However, several constraints affect cassava processing which limit the contribution that the crop makes to the nation’s economy (Henry, S.K, A. Westby and C. Collinson, 1999). The constraints include the following, lack of fund, inadequate processing and storage facilities and inefficiency in input supply and distribution, high cost of frying pans, inadequate know- how on processing and storage to enhance shelf life, high transaction cost, market uncertainty, inability of the processors to keep adequate records of production cost as well as the tedious operation technology (Bello, 2003).
It is documented that increasing hectarage, fallow length and use of organic and inorganic fertilizer increases cassava output (Isiohoraja and Idoge, (2005); Osugri 1996; Arene and Mkpado (2004). Very few works, example: Ekwe and Ekwe (2005), Alinor (2002), Oyewole and Sanni (1995) and Ayinde, I.A, O.F. Ashaolu, S.A. Adewuyi and M.U. Agbonlaho, (2005) examined processing and marketing of cassava products. The study by Ekwe and Ekwe (2005) concentrated on processing of cassava into gari and its marketing. There was no report on the marketing channel which should have given insight into the development of the processing enterprises and marketing margins associated with each channel. Similarly the study by Alinor (2002) determined the profitability of processing cassava into gari and fufu in Nsukka and did not consider order derivatives like chips, and flour. Presently, the presidential initiatives on cassava concentrates mainly on export of cassava flour and its use in baking industry, production of starch and cassava chips as well as export of gari. The need therefore, is to document the present experiences of farmers in processing and marketing of cassava derivatives. With respect to rural economy, where most of the cassava productions take place and on which the Federal Government will rely to succeed in this reform initiatives, the questions are: which cassava derivative gives the highest revenue to farmers and what marketing channel should farmers adopt? This is because improving processing and marketing efficiency of cassava products will reduce food insecurity, poverty and enhance the success of the reform initiatives on cassava.
1.3 Objectives of the Study
The broad objective of the study is to compare the economics of selected cassava derivatives in Uzo-Uwani Local Government Area.
The specific objectives of the study are to:
- describe the socio-economic characteristics of marketers of selected cassava derivatives in the study area;
- describe the methods of processing selected cassava derivatives;
iii. describe the marketing channels of selected cassava derivatives;
- compare the return per naira of investment of marketing cassava flour, chips and gari;
- determine the cassava derivatives with the highest income;
- estimate the factors affecting profitability of the selected cassava derivatives;
vii. identify constraints associated with processing and marketing of cassava derivatives (flour, chips and gari)
viii. make recommendation for development of the presidential initiatives on cassava.
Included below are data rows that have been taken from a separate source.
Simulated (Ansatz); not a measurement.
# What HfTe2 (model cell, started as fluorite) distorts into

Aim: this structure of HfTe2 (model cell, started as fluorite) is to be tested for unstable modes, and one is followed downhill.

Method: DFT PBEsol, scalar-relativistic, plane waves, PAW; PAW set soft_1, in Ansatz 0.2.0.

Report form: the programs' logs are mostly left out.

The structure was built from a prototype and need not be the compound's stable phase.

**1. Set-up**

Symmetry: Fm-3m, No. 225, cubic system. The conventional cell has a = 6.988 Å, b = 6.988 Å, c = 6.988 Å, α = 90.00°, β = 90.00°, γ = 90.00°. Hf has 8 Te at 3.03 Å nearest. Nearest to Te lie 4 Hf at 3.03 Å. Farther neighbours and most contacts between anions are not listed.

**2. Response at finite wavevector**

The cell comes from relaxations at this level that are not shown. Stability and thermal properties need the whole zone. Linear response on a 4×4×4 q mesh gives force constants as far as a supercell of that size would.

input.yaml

The following null hypotheses were tested:
- There is no significant difference between the profit from marketing cassava chips, flour and gari.
- Profitability of cassava derivatives does not depend on the socio-economic Characteristics of the marketers such as gender and marital status.
Cassava is one of the most important energy sources in the human diet in the tropics. It is an important staple, and cash crop that thrives where most other crops fail (Philip, 2005). Despite the rapid growth of cassava cultivation in Nigeria, processing and marketing are still constrained by certain factors namely; inadequate improved varieties, poor farm management which may not be good for export products, high pressure on land leading to cultivation of cassava on depleted soil, high cost of labor for all production processes, high cost of tubers from the production centers to processing sites and inadequate processing equipment (Bello, 2003).
Rural people even those in Uzo-Uwani make livelihood from processing of cassava into gari, fufu, tapioca, chips, for food and income. But the profitable enterprises that evolved from marketing of cassava derivatives are yet to be empirically documented. Also, the current NEEDS policy document highlighted cassava as one of the export crops of Nigeria, hence it’s enlisting as one of the presidential initiatives/strategies for realization of $5billion from cassava export in 2001(NEEDS 2003). Thus, the study of comparative economics analysis of selected cassava derivatives is necessary, because it will determine the derivatives that have the highest net income, the marketing channel, processing constraints as it affects processors and marketers as well as the exports potentials.
The findings from this study will help policy makers, researchers and processors to address the issue of cassava processing. The study is further justified because its findings and recommendation will benefit researchers as it will serve as a reference point for further studies, processors will be more informed on the profitability of the derivatives and hence in choice making.